This week, we begin in Greenwich Village:
Inside Llewyn Davis
Rated R, 105 minutes. Available Tuesday on DVD and Blu-ray and in various digital download formats.
In this sublime shaggy-dog story from the Coen brothers, Oscar Isaac plays Llewyn Davis, a mooch and a bit of a jerk. But in 1961 Greenwich Village, he also seems to be unequal parts of the many folk singers who broke on the scene about that time.
Davis’ disastrous personal life offers rich material. He seems to be homeless, and bums a couch when and where he can. Plus, he’s impregnated Jean (Carey Mulligan), the girlfriend of his good friend, Jim (Justin Timberlake).
Before long, Davis travels to Chicago, sharing time behind the wheel with the surly driver (Garrett Hedlund) for musical oddity Roland Turner (John Goodman). Once in town, Llewyn auditions for a folk club owner (F. Murray Abraham) who rejects him outright.
Then it’s back to New York, where the rest of the folk singers share various traits, as new songs blend in with some standards.
Directors-writers Ethan and Joel Coen never seem to take Llewyn or his cohorts seriously, but make an evocative, fun trip back in time with tuneful music and a deadpan hilarious line here and there.
DVD extras include a comprehensive 43-minute “making of” featurette, “Inside Inside Llewyn Davis,” with plenty of cast and crew interviews.
Wicked Blood (2.5 stars) Abigail Breslin (Little Miss Sunshine) stars as Hannah, a teenage girl in some vague Southern town (the film was shot in Louisiana) who tries to break free of the destructive cycle she finds herself in. Hannah lives with her combative older sister, Amber (Alexa Vega), and their drug-addicted uncle Donny (Lew Temple).

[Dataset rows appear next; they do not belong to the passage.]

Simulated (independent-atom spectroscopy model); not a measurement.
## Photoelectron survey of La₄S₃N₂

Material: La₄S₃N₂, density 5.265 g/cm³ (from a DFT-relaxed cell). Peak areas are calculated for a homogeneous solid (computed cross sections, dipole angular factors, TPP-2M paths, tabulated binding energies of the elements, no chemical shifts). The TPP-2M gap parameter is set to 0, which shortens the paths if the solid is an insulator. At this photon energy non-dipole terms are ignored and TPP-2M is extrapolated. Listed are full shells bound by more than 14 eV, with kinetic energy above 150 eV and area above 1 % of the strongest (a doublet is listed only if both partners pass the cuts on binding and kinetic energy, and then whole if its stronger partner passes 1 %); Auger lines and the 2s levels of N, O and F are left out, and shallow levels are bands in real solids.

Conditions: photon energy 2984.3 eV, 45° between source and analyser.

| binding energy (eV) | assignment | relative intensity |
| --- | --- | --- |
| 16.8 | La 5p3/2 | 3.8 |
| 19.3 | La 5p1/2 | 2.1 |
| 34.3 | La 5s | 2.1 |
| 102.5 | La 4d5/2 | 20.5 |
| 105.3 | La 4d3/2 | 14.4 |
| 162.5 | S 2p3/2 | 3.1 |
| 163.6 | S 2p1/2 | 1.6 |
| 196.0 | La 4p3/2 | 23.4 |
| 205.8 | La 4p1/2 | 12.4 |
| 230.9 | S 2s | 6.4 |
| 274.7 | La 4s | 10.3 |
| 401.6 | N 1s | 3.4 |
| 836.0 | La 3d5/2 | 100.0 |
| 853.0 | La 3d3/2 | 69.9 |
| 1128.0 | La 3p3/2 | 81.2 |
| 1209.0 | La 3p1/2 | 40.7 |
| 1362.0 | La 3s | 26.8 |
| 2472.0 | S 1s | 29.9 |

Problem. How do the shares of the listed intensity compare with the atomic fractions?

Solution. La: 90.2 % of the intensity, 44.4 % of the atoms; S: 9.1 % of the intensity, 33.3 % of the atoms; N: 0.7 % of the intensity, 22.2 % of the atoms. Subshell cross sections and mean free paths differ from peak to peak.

Hannah wants independence and seeks it by delivering drugs on her bicycle for her so-called “Uncle” Frank (Sean Bean), a local crime boss. But trouble rises, and fingers are pointed when Hannah decides she can make even more money by diluting the drugs and setting out on her own. Bad idea, child.
Moderately entertaining but discomforting film from writer-director Mark Young. Not rated, 94 minutes. The DVD includes four cast and crew interviews.
The manufactured-on-demand releases from the Warner Archive Collection have become downright current with two releases from 1982-83.
The Year of Living Dangerously (3.5 stars) A young chain-smoking Mel Gibson stars in this atmospheric political drama set in Jakarta, Indonesia, in 1965 as dictator Sukarno feels the first rumblings against his repressive regime.
Gibson plays Guy Hamilton, a relatively inexperienced journalist thrown into the cutthroat, competitive scramble among foreign reporters for news to send home. But Hamilton quickly becomes connected, scoring interviews and sending back scoops, mainly due to information given him by photographer Billy Kwan (played in an odd bit of casting by Linda Hunt, who won an Oscar for best supporting actress).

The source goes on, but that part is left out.